How Canadian Technology Is Tackling The Food Waste Crisis
From the Huffington Post
Despite rising food insecurity, $31 billion of it is wasted every year in Canada, a number soaring to $1 trillion worldwide as 30 per cent of food goes uneaten. The vast majority of food waste happens at production, processing and retail levels rather than on the consumer side.
To help address this, France famously passed unanimous legislation requiring supermarkets to either give unsold food to charity or send it to farmers for use as feed and fertilizer. Here in Canada, food rescue organizations like Second Harvest help get unspoiled food from retailers, manufacturers, restaurants and caterers to charities, delivering ingredients for over 22,000 meals daily.
But we live in hi-tech times, so technology is also being used as a weapon in the war on food waste. Here’s a look at how homegrown Canadian tech is trying to tackle our food waste crisis.
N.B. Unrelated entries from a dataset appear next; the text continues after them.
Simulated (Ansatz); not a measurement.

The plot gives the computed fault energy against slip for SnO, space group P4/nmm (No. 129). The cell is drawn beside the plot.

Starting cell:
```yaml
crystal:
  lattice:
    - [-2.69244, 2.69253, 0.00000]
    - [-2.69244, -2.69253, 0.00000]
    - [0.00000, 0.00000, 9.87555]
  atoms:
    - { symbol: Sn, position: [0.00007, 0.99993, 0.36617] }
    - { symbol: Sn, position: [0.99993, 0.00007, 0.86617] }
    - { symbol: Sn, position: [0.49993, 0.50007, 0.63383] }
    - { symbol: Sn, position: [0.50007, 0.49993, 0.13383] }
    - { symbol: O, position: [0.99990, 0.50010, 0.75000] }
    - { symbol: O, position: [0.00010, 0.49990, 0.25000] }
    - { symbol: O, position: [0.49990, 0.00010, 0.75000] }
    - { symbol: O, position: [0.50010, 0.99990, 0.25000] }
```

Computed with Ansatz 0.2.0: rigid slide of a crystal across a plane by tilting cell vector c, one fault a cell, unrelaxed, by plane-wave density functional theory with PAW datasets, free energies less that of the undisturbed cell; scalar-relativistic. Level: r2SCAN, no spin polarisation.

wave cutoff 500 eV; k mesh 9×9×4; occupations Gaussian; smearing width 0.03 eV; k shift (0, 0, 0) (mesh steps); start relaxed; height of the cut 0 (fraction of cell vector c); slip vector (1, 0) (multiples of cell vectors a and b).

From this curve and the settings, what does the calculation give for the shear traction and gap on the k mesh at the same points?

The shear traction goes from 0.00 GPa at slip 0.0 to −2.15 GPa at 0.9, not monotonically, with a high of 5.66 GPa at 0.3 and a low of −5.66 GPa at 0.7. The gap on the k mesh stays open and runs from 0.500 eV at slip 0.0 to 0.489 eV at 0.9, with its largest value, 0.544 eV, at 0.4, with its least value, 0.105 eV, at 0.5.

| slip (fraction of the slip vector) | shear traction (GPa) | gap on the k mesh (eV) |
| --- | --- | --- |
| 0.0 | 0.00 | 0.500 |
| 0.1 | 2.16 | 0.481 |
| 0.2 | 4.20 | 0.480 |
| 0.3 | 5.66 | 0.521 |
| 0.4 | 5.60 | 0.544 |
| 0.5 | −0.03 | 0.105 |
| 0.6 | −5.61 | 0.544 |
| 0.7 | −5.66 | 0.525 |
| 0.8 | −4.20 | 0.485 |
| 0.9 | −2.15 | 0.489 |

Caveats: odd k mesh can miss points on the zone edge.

- Nanotechnology: Jay Subramanian, a plant agriculture professor at the University of Guelph, and his team of biotech scientists have devised a food spray that the CBC reports “uses a nanotechnology-based application of hexanal, a natural plant extract that prevents fruit spoilage.”
- App: Flashfood “is essentially the discount food rack on your cellphone and it’s a means for grocery stores, restaurants, food vendors, being able to resell their surplus food before they’re going to throw it out,” founder and CEO Josh Domingues told CityTV.
- App: Ubifood is a Montreal-based competitor to Flashfood, giving geolocation-based real-time push notifications to inform users of discounted food in their area that might otherwise be thrown out by the end of the day.
- GMOs: Despite continuing if unfounded public skepticism over GMOs, B.C.-based Okanagan Specialty Fruits has received approval by Canadian and American authorities to sell their signature non-browning Arctic Apple.